Family Register [John Ruddick/Catharine A. Green of Forestburgh, New York and descendants; record of John Ruddick's remarriages]

Lithographed and published by Nathaniel Currier American

Not on view

This horizontal print was was printed and published in 1846 by Nathaniel Currier as a blank "FAMILY REGISTER" with four columns --separated by fluted Corinthean pillars (hand-colored in gold-yellow watercolor) between four subheadings (reading from left to right): 'FAMILY/NAMES."; "BORN...."; "MARRIED...."; AND "DIED...". These subheadings are imprinted beneath four small ornately framed vignette scenes (from left to right): a family walking outdoors (a couple and two children; the woman is wearing a red dress); interior with a woman wearing a red dress (and white apron) seated beside a cradle; a couple (woman in yellow dress) standing before an altar and pastor; and an outdoor scene with a widow and child kneeling beside an memorial tomb inscribed "I know that/My Redeemer/Liveth." The "Family Register" print had been sold blank so that those who purchased it could inscribe their own family names and dates.

Probably on the occasion of his marriage to Catharine A. Green in 1847, John Ruddick (1822–1902) of Forestburgh, New York, purchased this print, so they could record their own names, birthdates, marriage date, along with those of their subsequent descendants. Ruddick owned a lumber mill, and in 1854, was Forestburgh's Town Supervisor; later, Ruddick Pond, located in that Sullivan County community, was named for him. This Family Register records the death of Catharine in 1862, and John Ruddick's subsequent remarriage to Susan Reed in 1868. Then, following Susan Reed Ruddick's death after the birth of their daughter Anna Susan in 1869, John Ruddick married again in 1881 to Sarah L. Warring. Several other family names and dates are noted. This "Family Register" also provides family documentation for thee quilts (one by Susan Reed Ruddick, and two by her daughter Anna) donated to the Metropolitan Museum of Art (1976.198.1, -2, -3).

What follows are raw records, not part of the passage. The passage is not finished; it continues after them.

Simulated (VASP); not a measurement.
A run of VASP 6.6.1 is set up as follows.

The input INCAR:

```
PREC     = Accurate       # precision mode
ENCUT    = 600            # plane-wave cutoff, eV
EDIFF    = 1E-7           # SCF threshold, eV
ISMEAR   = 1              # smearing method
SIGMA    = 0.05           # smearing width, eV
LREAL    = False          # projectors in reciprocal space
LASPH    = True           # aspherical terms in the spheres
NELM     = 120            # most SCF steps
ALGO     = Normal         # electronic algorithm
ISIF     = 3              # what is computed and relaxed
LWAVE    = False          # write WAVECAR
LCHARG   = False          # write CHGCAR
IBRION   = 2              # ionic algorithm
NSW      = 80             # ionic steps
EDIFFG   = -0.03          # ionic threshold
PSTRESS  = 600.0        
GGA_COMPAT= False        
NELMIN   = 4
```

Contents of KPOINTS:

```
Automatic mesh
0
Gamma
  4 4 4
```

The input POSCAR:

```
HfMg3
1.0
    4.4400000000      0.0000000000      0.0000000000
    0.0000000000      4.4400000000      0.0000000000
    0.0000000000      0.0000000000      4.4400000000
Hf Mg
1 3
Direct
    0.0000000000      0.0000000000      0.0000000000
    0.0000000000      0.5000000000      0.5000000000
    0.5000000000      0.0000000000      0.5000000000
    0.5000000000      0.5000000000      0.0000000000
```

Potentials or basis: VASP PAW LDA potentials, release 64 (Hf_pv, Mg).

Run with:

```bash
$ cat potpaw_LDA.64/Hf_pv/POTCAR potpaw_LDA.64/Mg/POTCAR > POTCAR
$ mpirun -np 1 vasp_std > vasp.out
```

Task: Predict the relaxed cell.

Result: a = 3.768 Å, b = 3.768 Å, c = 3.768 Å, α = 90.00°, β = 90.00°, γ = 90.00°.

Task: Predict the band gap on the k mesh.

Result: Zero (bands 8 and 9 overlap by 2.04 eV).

Nathaniel Currier, whose successful New York-based lithography firm began in 1835, produced thousands of prints in various sizes that together create a vivid panorama of mid-to-late nineteenth century American life and its history. People eagerly acquired such lithographs featuring picturesque scenery, rural and city views, ships, railroads, portraits, hunting and fishing scenes, domestic life and numerous other subjects, including political cartoons, as an inexpensive way to decorate their homes or business establishments. As the firm expanded, Nathaniel included his younger brother Charles in the business. In 1857, James Merritt Ives (the firm's accountant since 1852 and Charles's brother-in-law) was made a business partner; subsequently renamed Currier & Ives, the firm continued until 1907.